Risks for taxpayer in bank nostalgia
The Government and Deputy Prime Minister Jim Anderton, to be more specific, seem intent on setting up a people's bank.
Something, it seems, like the old Post Office Savings Bank and probably based on New Zealand Post's network.
But what is the problem they are seeking to solve? Branch closures and high fees are principal concerns. But envy at large profits being made by the foreign-owned major banks and a sentimental attachment to the past may also have something to do with it.
Mr Anderton alluded to the fees issue this week when he accused the banks of reversing roles with the 19th century Australian bushranger Ned Kelly, saying that these days it was the banks who robbed him.
Beyond doubt, the banks are charging more for transaction services than before, and they are closing branches and depriving some rural communities of ready access to bricks and mortar.
Then again, the number of electronic channels has multiplied and the internet is quickly shifting banking from the street corner into the living room.
Nevertheless, Mr Anderton still wants low-cost public and community banking readily available to ordinary New Zealanders.
The question remains, how is he going to do it without losing heaps of taxpayer money on the way? The banking system is vastly different from that of even 20 years ago. Banks are charging more in fees. But that is because the days are gone when they used fat 4 per cent loan margins to subsidise counter transactions.

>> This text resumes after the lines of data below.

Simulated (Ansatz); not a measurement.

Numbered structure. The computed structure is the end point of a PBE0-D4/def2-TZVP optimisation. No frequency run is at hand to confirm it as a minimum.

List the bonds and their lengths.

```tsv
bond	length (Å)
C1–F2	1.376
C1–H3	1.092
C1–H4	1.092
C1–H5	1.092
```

Instead, cherry-pickers, which may soon include The Warehouse as well as Farmers, have pushed back loan margins to the point where the banks have little choice but to charge for transaction costs where they arise.
While Mr Anderton was not actually saying so, the kind of bank he envisages will most likely serve those on low incomes and beneficiaries - the very customers least liked by mainstream banks. They bring little in low-cost deposits, they have higher delinquency rates and disproportionately high numbers of transactions.
That is not to say that something should not be done to ensure all New Zealanders have access to bank services.
The problem has been grappled with overseas. Some countries have adopted regulatory solutions, under which all banks are forced to offer low-cost accounts to anyone who wants them. Admittedly, they are less inclined to promote them, which could be a matter for regulation as well.
But it does allow for a level playing field and avoids the huge establishment costs of hanging a bank off NZ Post. More to the point, it avoids the risk to the taxpayer and NZ Post that things might go horribly wrong.